A Google Maps view of the accident site shows a non-standard sign at the T-intersection instead of a required, Checkerboard sign.

Lack of conformity to standard signage and geometric design of roads can lead to tragedies like the one that occurred on Saturday, October 6, 2018 near Scholarie, New York. Twenty persons died when a limo passed through the T-intersection of Highway 30 and 30A and plowed into an embankment.

A Google Maps view of the site (shown above) indicates that a standard, Checkerboard sign that is required at the termination points of roadways, was not installed at the time of the Google Maps imagery. It is not known whether that lack of signage was corrected since the time of the Google imagery and before this crash. Unfortunately all the reports about the crash failed to include any relevant photographs that would confirm or deny that this problem existed.
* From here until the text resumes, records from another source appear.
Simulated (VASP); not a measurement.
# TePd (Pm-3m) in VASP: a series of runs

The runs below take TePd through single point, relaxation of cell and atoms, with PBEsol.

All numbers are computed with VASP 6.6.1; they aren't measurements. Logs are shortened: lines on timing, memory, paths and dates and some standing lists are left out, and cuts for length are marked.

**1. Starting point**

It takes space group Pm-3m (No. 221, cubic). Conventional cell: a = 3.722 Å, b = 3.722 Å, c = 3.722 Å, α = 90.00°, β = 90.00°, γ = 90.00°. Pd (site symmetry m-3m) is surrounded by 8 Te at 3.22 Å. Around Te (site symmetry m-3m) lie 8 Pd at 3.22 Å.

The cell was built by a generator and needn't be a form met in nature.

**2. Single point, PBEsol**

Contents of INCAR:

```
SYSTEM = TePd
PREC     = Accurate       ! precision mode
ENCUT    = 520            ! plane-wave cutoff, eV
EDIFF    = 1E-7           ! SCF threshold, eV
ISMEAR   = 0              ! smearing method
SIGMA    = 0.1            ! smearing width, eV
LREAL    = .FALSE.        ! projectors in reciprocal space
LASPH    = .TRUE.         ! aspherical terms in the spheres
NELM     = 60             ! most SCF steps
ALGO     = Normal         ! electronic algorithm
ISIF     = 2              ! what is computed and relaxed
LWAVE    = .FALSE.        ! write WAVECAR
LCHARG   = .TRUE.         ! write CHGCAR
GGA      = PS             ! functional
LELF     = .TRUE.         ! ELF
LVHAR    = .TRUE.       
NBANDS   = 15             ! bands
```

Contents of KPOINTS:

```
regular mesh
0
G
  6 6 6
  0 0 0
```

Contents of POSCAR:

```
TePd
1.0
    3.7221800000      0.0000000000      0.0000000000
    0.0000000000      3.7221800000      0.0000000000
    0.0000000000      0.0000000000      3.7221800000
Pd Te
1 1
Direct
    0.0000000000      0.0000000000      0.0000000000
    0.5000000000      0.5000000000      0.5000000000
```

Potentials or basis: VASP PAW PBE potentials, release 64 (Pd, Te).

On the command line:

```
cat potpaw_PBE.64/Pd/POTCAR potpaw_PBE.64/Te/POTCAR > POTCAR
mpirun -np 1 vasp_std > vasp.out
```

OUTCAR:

The Manual of Uniform Traffic Control Devices (MUTCD) is a document that has been adhered to throughout North America in terms of its guidelines for the proper types and locations of standardized signs. The standardization of such signage is absolutely critical so that drivers from all parts of North America can visit various regions and drive safely throughout the highway systems of the continent.

An excerpt page from the MUTCD is shown below outlining the requirement of the Checkerboard sign.

When vehicles approach a T-intersection from a down grade the requirement to provide additional warning of the termination of a road is absolutely essential. Regardless of the posted speed of a road, vehicles may be travelling faster on such a down grade because of the effect of the acceleration due to gravity. Rumble strips on the pavement or additional signage such as the duplication of a stop sign can help to warn drivers of the road’s termination. It is noted at the site of the limo crash that only a single stop sign was posted while in many such instances stop signs are placed on both sides of the road in case one of the signs becomes blocked from view (i.e. by large or tall traffic).